A couple of newspaper headlines caught my eye recently. The first, in the London Evening Standard, had the boss of Telford Homes calling for post-election planning freedom to tackle the capital’s acute housing shortage. Good on him, I thought. That was until I read the next two paragraphs, which said Telford managed to sell two-thirds of its Manhattan Plaza development despite the uncertainties created by the general election. The article goes on to crow that Chinese and Hong Kong investors snapped up most of the flats.
The next article, in Construction Enquirer, reported on communities secretary Greg Clark’s call to speed up the release of surplus land and property. Clark says: “The scale of our ambition is clear – to release enough surplus and redundant public sector land for 150,000 homes over the next five years… I want to see it… turned over for house building.”
Investors in Hong Kong and China must be drooling at the prospect of all this property coming on to the market so that they can lodge their money in a safe place.
"Investors in Hong Kong and China must be drooling at the prospect of all this property coming on to the market so that they can lodge their money in a safe place."
Normally when you increase capacity in anything, prices become more competitive. But a lot of this property is either unoccupied or used as a pop-in place when in town. With global uncertainty London property is an even better bet these days, so in real terms supply is being choked. It does beggar belief that most of the large-scale developments will rarely end up housing genuine locals.
The third headline, in the Daily Telegraph, was about the 3.3 million over-55s stuck in oversized homes, leaving 7.7 million bedrooms unoccupied. If they could find properties to downsize, it would unlock 18% of the property market. There is increasing recognition, says research by Legal & General and the Centre for Economics and Business Research, that there is not enough supply.

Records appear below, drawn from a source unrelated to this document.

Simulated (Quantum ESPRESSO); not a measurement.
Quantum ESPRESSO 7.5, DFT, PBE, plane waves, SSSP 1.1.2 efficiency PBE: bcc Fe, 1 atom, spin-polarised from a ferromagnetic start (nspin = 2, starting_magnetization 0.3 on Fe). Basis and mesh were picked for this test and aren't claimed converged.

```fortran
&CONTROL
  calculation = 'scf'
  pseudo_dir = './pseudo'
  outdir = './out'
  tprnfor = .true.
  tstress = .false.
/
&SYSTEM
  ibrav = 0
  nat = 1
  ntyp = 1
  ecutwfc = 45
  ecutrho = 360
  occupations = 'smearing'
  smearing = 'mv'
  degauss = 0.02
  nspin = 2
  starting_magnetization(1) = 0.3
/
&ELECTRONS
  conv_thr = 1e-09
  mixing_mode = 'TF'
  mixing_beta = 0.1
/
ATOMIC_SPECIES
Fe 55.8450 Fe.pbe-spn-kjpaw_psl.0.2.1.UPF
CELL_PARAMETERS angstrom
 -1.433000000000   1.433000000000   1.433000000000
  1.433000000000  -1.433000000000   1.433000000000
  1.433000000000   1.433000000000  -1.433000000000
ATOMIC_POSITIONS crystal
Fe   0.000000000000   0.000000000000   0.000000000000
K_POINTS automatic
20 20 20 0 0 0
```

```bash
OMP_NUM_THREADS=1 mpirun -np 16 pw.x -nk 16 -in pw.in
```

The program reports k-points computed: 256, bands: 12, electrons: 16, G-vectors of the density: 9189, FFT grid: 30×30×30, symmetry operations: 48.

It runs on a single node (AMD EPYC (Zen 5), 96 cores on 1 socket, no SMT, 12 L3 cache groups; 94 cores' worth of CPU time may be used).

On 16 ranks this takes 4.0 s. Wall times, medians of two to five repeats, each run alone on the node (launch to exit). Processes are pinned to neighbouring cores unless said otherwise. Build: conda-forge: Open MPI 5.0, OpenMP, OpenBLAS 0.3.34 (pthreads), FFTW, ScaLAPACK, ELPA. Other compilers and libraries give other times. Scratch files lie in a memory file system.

At the end of the day, the housing business model needs changing. Rather than sell off land for developers to make excessive profits with little social benefit, just pay builders to build under contract – and constrain the market to avoid the excesses that are beginning to happen.
Affordable housing is a misnomer. Anything is affordable with the money of the Emir of Qatar, who recently paid £50m for a Mayfair property. We need reasonable cost, good-quality housing within the reach of average people. The house building oligarchs seem to be on a different page altogether.